BPS members sometimes find Indian artifacts while searching for fossils, usually near lakes, or in gravel bars and creeks. There are certain guidelines and laws that apply when one finds these artifacts. Eugene Futato of the Office of Archaeological Research provided the following information to help BPS members make decisions regarding finding of artifacts.

University of Alabama - Office of Archaeological Research
Senior Archeologist/Curator - Eugene M. Futato
205 371-8709


General Rules regarding Indian Artifacts in the State of Alabama -

There are different rules depending on whether the artifacts are found on State property, or on private property:

1) It is against the law to collect artifacts on state property (such as road right of ways), and would violate laws regarding theft of state property, and the Alabama Antiquities Law. If one collects and transports artifacts across state lines, it would then be a violation of federal laws, including the Archaeological Resources Protection Act.

2) If human remains are found on state property, the Archaeology Research department should be notified so the site can be documented and studied. A permit from the state Historical Commission is required to collect human remains on state property.

3) If items are found on private property, the landowner can decide what to do with the artifacts. Even if a site is weathering out into a creek, the landowner is under no obligation to protect the site.

4) When items are found in gravel bars, they are out of context, and have mostly lost their usefulness to archaeologists. There is probably no harm in collecting them, nor would reporting them help researchers, unless the site where they are weathering out is found.

5) If artifacts are found in situ at a site, like on a river or creek bank, the landowner may want to inform the Archaeological Research department.

6) If human remains are found on private property, the Archaeology Research department would very much like to be notified so the site can be documented and studied. However, private landowners are under no obligation to report these sites, though it could prove to be very helpful to researchers.

Code of Alabama

Below is shown the current (2003) Alabama law relating to artifacts. Check The Code of Alabama 1975 state web site for most current version.

Code of Alabama
Title 41 - State Government
Chapter 3 - Aboriginal Mounds, Earthworks and other Antiquities

Section 41-3-1 Reservation of exclusive right and privilege of state to explore, excavate or survey aboriginal mounds, earthworks, burial sites, etc.; state ownership of objects found or located therein declared.

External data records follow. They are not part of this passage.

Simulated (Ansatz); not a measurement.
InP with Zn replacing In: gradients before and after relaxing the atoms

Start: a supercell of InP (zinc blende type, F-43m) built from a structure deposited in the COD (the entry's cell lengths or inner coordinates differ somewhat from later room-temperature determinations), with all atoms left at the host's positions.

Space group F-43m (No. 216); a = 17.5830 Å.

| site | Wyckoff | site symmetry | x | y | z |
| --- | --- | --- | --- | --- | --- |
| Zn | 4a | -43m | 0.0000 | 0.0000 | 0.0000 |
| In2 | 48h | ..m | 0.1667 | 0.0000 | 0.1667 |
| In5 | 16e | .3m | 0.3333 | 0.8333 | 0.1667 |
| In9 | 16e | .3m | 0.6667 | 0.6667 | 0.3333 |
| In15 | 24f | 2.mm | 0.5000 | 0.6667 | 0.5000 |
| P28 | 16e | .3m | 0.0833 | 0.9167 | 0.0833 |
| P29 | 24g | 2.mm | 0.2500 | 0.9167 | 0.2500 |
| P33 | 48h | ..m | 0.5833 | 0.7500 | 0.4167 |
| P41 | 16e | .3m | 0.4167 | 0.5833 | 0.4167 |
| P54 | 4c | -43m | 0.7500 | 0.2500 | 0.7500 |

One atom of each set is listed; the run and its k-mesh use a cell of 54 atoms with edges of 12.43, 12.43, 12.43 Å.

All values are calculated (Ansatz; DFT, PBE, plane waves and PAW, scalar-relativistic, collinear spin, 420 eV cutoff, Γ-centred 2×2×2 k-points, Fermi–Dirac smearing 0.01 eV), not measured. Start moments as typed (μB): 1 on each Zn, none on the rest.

The State of Alabama reserves to itself the exclusive right and privilege of exploring, excavating or surveying, through its authorized officers, agents or employees, all aboriginal mounds and other antiquities, earthworks, ancient or historical forts and burial sites within the State of Alabama, subject to the rights of the owner of the land upon which such antiquities are situated, for agricultural, domestic or industrial purposes, and the ownership of the state is hereby expressly declared in any and all objects whatsoever which may be found or located therein.

Section 41-3-2 Nonresidents not to explore or excavate remains or carry away, etc., from state objects discovered therein, etc.

No person not a resident of the State of Alabama, either by himself personally or through any agent or employee or anyone else acting for such person, shall explore or excavate any of the remains described in Section 41-3-1 or carry or send away from the state any objects which may be discovered therein or which may be taken therefrom or found in the vicinity thereof.

Section 41-3-3 Explorations or excavations of remains not to be done without consent of owner of land and not to injure crops, houses, etc., thereon.

No explorations or excavations shall be made in any of such remains without the consent of the owner of the land first had and obtained and unless such work is done in such way as not to injure any crops, houses or improvements on the land adjacent to or forming a part of such remains.

Section 41-3-4 Explorations or excavations not to destroy, deface, etc., remains; restoration of remains after explorations or excavations.

No explorations or excavations shall be made which will destroy, deface or permanently injure such remains; and, after any such explorations or excavations, they shall be restored to the same or like condition as before such explorations or excavations were made.

Section 41-3-5 Disposition of objects taken from remains.

No objects taken from such remains shall be sold or disposed of out of the state, but when removed therefrom the objects so gathered shall be retained in state custody and either placed in the collection of the Department of Archives and History or in the museums or in the libraries of the educational or other institutions of the state or they may be exchanged for similar or other objects from other states, museums, libraries or individuals.

Section 41-3-6 Exploration or excavation of aboriginal mounds, earthworks, etc., contrary to law.

Any person who shall explore or excavate any of the aboriginal mounds, earthworks or other antiquities of this state contrary to the laws of this state shall be guilty of a misdemeanor and, upon conviction, shall be fined not more than $1,000.00 for each offense.

Federal Laws

The Archaeological Resources Protection Act of 1979 (also known as 16 U.S.C. 470) was enacted to protect archaeological resources on public (Federal) lands and Indian lands, such as reservations and National Forests.